For Each, Replace

Posted 2008-05-23

My greatest weakness as a programmer (other than impatience) is how little I know about relational databases. I know how it happened—I spent my twenties working in high-performance scientific computing, before very large scientific databases became common, and there was always somebody else to worry about that side of things for the projects I was on in my thirties—but it trips me up with ever-increasing frequency.
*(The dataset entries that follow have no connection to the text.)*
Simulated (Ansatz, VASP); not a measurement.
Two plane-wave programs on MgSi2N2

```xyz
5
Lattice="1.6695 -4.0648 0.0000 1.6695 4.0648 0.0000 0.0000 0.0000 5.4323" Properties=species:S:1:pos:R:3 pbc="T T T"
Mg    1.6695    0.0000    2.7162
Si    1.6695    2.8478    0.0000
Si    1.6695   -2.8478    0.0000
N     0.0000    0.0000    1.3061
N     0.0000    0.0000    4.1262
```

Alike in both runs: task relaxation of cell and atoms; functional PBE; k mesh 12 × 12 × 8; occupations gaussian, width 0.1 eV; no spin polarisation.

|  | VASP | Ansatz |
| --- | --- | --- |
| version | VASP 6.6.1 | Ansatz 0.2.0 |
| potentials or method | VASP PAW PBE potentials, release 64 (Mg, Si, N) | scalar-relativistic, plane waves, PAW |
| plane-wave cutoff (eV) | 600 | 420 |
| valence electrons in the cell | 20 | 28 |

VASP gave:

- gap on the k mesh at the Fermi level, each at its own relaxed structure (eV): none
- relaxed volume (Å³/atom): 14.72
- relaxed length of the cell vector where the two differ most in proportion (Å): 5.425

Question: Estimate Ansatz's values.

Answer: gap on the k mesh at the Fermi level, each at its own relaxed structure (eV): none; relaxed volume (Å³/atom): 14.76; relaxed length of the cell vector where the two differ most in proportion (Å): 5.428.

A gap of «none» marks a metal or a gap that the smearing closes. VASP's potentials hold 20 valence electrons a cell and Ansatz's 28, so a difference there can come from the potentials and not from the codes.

So, having told my students many times not to be ashamed of not knowing things, I figure I should set a good example and parade my own ignorance in public. The entries in this blog are stored in a PostgreSQL database as chunks of text. I’ve discovered that different entries represent characters in different ways: the long dash, for example, is usually a triple dash “—”, but is also sometimes represented as either a two-byte or three-byte sequence (depending, I presume, on what machine I was on the day I wrote the entry—I sometimes compose in a regular editor, then paste the entry into the blog). I’d like to clean up these inconsistencies, which means doing search/replace on approximately 1450 database entries. As I see it, my options are:

Write a shell script that uses the command-line PostgreSQL client to pull entries in turn, run them through sed(1), and push the results back into the database.
Write a Python script that connects to the database, pulls the entries, does string substitution, and pushes the results.
Learn a little more SQL and do this with a query of some kind.

3 is where I’m stuck. I know how to find the offending entries: “select entry from table where entry like chars”. I even think I know how to do string substitution. My question is, how do I push the results back into the table? I clearly want to replace each entry with the update of itself; is there a way to do this, or do I insert a new bunch of rows into the table, then delete the old rows? How? And why?

Categories: programming